Charles Toase interview: Background

To start, please could you give your full name, date and place of birth?

Charles Alpin Toase, born on 9 August 1927. I was born in a nursing home in Kingston. My birth certificate says 50 Kingston Hill but my family were living in Wimbledon at the time. 

What were your parents’ names, their backgrounds and how big was your family?

My mother was Jessie MacGregor and that accounts for my second name Alpin because her branch of the MacGregor family had the tradition that they were descended from the first King of Scotland. The name Alpin was handed down through the generations and the eldest son had it as his second name. This goes way, way back. My mother was actually called Alpina. I was called Alpin as my second name but at that point the family petered out as they only had daughters. So my daughter was called Alpin and her first daughter too as her second name, but after that I suppose it will disappear.

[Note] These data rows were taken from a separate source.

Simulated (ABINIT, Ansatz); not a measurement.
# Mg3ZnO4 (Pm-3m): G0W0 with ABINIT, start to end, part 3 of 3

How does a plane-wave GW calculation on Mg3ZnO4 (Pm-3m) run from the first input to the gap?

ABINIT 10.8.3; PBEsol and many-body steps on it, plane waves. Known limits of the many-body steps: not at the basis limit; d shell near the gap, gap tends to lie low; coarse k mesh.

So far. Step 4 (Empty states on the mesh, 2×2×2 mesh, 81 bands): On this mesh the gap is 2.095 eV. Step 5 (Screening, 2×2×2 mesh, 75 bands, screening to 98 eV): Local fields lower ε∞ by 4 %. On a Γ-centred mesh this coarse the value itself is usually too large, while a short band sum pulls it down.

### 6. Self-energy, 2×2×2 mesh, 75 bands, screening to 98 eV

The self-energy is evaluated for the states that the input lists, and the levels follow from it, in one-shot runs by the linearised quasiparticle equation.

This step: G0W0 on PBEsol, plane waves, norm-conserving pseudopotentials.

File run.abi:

Do you have any siblings called Alpin or otherwise?

No, I was an only child.

When did you move into your first home and was it in Wimbledon?

That was 77 Lambton Road and I presumably moved in in August 1927. That house was bombed during the last bombing of Wimbledon in 1944 by a doodlebug which also went right through to Amity Grove and demolished a number of other houses. So that house has disappeared and there is a new house there now.

What was your father’s occupation?

His name was [Walter] Toase and he was in shipping, grain shipping, he was on the Baltic Exchange. If I can go back a bit, his father was also in the same firm. It was a French firm, Louis Dreyfus in Paris. My grandfather worked there and then came to the London office and my father carried on in that business. But the Toases had been in France for a long time. They started in Yorkshire, it was a Yorkshire name, and sometime at the end of the 1700s my great, great grandfather – I’m never sure how many greats - came south. He was a Methodist minister and he went to the Channel Islands, married a Jersey girl called Margaret de Jersey, and then moved to France where he was in charge of the Methodist missions in France. Their children continued to live in France and married there. My grandfather married a French woman and then came back to London and lived in Merton Hall Road and Lambton Road. So that’s that bit of ancestry.